In my last post, I shared the story of how when my husband and I began our married life in 2016, we were renting our current home from my parents, who had purchased it as an investment property. We were incredibly grateful for the opportunity to live in really nice home, which normally we could have barely been able to afford (my parents were generously renting it to us at a discount). Nevertheless, it definitely was not our “dream home.”
As we worked hard to increase our income, we started dreaming more about the kind of house we might actually buy one day. I figured that buying and selling a house is expensive (not to mention moving costs!), so at the time, I assumed our first home would be our forever home. This was one of the reasons that I discounted the townhome we were living in—I knew it could serve our needs now and even for the next 5-10 years, but I wasn’t sure that it would be big enough down the line. However, we live in an expensive area on a modest income, so there honestly wasn’t much else we could afford that we would actually want to live in.

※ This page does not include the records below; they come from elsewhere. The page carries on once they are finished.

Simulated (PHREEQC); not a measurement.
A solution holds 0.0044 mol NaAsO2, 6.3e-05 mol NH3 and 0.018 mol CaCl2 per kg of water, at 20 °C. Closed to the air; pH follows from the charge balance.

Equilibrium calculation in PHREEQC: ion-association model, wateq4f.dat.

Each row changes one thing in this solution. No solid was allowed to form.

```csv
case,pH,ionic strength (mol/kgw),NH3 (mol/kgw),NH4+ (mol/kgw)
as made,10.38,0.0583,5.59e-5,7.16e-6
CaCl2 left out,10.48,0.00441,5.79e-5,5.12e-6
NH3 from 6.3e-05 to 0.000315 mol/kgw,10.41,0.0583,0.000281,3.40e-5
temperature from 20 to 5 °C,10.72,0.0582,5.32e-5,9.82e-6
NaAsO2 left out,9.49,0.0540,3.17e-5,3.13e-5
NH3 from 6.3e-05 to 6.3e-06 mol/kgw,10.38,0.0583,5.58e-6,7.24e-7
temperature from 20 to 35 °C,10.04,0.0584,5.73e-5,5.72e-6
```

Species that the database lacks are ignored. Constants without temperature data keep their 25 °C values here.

There were a few other really nice townhome developments in the area that I had my eye on—condos that were similar to ours, but built a bit more recently, with vaulted ceilings in the living room, crown molding, and a large master bathroom with a big jacuzzi tub (one of my life goals is to live in a home with a jacuzzi!). So we went to a few open houses in the summer of 2017, and to my surprise, as nice as these homes were, they were really no bigger than our townhome, and at nearly $100,000 more than ours would cost, I wasn’t sure that all those fancy features were really worth it. The more I thought about it, our townhome started to look like a really good deal.
By the beginning of 2018, my husband and I had both received significant raises, so we asked my parents for their financial advice (since we are still no where close to making enough money to pay our own financial advisor—hah!). We had been scrimping and saving for what seemed like forever, so it was an “odd” problem to try and figure out what to do with our “extra” income. To my shock, my dad said out of the blue, “Why don’t you buy a house?” Of course, they didn’t mean just any house—they wanted us to buy the house we were living in! They were at a point where it was advantageous for them to sell it, and finally, we were at the point where we could actually afford to buy it!
All the sudden, things just clicked for us, and we realized that this made so much sense. We could buy our house now, start building up equity in it, and even if we sold it 5-10 years down the line to buy our “forever home,” we really couldn’t lose money on it. The other very important factor was that interest rates were really low, which is why my parents strongly encouraged us to buy sooner rather than later. As it turned out, because we got a 15-year mortgage with over 20% for the downpayment, our bank was able to offer us an incredibly low interest rate, which is saving us thousands of dollars in the long run.
So, in February we met with a real estate agent and began the process of applying for a mortgage, and on March 20th, 2018 we closed on our home! I still can’t believe it happened so fast! It felt like a huge decision (and it WAS), but we felt so confident about it, that I really wasn’t nervous at all. And exactly one year later, I still feel like it was one of the best decisions we’ve ever made (other than getting married of course!). We have grown to really love our home, and we discovered that we look at it totally differently than when we were just renting it. We are really excited to continue investing in fixing it up (like our upcoming basement renovation project!), and it is incredibly fulfilling to see the fruits of our labors pay off. Owning our home changed my mindset in so many ways, both big and small—like planting bulbs in our garden, because I knew we’d be around long enough to enjoy them. We’ve learned that one’s “dream home” really is built over time—it doesn’t just happen overnight—and even a home that we didn’t love at first can become a “dream home.”